Drug smuggling into the United States from South America presents a significant ongoing national security threat. Financial gains from smuggling provide drug cartels with funds for increased drug manufacturing and the purchase of weapons, exacerbating violence at the Mexican border and in the United States. Illegal drug entry into the U. S. involves land, air and sea trafficking activities. Maritime smuggling from Mexico or the Caribbean to the United States are critical ports of entry which require additional resources. These activities include the use of cargo containers, fishing boats, low-profile vessels, go-fast vessels, and narco submarines (both fully or semi-submersible). Some vessels are designed to allude surveillance by use of camouflage paint while others present a low radar cross section to avoid detection. A recent U. S. Coast Guard report cited that “annually, the Coast Guard interdicts more than three times the amount of cocaine seized at our borders and within the U. S. combined. ” It is believed that 90% of the cocaine being brought to the U. S. includes sea travel during the smuggling process. Despite the large amounts being seized, the Coast Guard is only able to interrupt about 20% of smuggled drugs due to limited resources. Consequently, the need exists for a long-term cost-effective surveillance capability that leverages available technology and assets.

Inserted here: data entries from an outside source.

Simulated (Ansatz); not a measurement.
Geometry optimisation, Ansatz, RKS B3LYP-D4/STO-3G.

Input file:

A joint U. S. Coast Guard, Navy, and Drug Enforcement Agency program should be directed by the White House to improve current maritime drug smuggling surveillance and detection methods. Hydrophones are an underwater microphone which can be used as part of a system to identify vessels based on their unique sound signature. During the Cold War the U. S. Navy created the Sound Surveillance System (SOSUS) to monitor for, and provide early detection, of Soviet submarines. Creation of a similar program for use by the USCG would provide a more precise long-term cost-effective technique to replace current high expense surveillance with aircraft and ships. Past experience in SOSUS will allow the Navy to assist the USCG in placement of a hydrophone network to surveille known or expected high density drug traffic routes. Following placement of the hydrophones, the USCG will create a database of sounds. Every maritime vessel creates a unique mechanical sound signature. Once collected, sound signatures will be added to the database and correlated to the vessel responsible for them. This database will be an ongoing project, as new vessels will need to be classified as a target for interdiction or not. Those that are not classified as a taget are included in the database, so future contacts can be safety ignored, thus conserving resources.
Use of the hydrophone network will provide significant strategic data, including the idenification of emerge routes. When a suspicious vessel has been identified by the hydrophone system, a drone will be dispatched to assess the target to discriminate non-concerning leisure or commercial vessels from those involved in trafficking. Drone pilots can be obtained from those currently employed by the Navy or the DEA.